This video features an easy and delicious recipe for a healthy alfredo sauce with low carb zucchini pasta,
|Boneless skinless chicken breast||1 , cut into small pieces|
|Button mushroom||1 Cup (16 tbs) , diced|
|Diced white onion||1/2 Cup (8 tbs)|
|Diced pancetta||1 Cup (16 tbs)|
|Garlic clove||2 , minced|
|Dried thyme||1 Teaspoon|
|Baby spinach||2 Cup (32 tbs) , chopped finely|
|White wine||1/2 Cup (8 tbs)|
|Chicken stock||1/2 Cup (8 tbs)|
|Evaporated skim milk||1 Cup (16 tbs)|
|Shredded asiago||1/2 Cup (8 tbs)|
1. Spray a large non-stick skillet with olive oil and bring to medium high heat. Add in the diced onion and saute. Add button mushrooms, chicken breast pieces, and the diced pancetta. Continue sauteing until the chicken is cooked through and the vegetables are tender, and the pancetta is just starting to get crispy.
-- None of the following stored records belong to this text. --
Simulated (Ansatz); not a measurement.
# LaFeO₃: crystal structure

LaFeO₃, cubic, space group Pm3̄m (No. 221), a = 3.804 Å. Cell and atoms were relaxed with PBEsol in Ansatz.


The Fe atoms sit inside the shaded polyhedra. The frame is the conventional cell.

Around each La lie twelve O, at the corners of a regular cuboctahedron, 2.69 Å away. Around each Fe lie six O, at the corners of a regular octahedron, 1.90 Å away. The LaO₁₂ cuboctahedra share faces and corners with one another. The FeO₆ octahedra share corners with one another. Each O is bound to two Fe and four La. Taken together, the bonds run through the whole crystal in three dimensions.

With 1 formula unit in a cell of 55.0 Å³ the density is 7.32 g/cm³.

2. Add the dried thyme, minced garlic, and de-glaze the pan with a 1/2 cup of white wine, and a half cup of chicken stock Bring to the boil and reduce the sauce by at least half.
3. Add the baby spinach and stir till it wilts. Pour in the evaporated skim milk, stir, and then finish with a half cup of shredded Asiago or Parmesan cheese.
4. Bring to a boil and simmer on low for five minutes as the sauce thickens. Finish with a half teaspoon of your favourite dried chiles.
5. Meanwhile, peel the green skin off the zucchini and then using the kitchen peeler, start at the top of the zucchini and peel into fettucccini zized strips. Stop when you get to the seeds.
6, Spray a non stick pan with a little olive oil and stir fry the zucchini strips over medium high for 2-3 minutes or until the zucchini is tender. Drain well.
7. Serve accompanied with the sauce.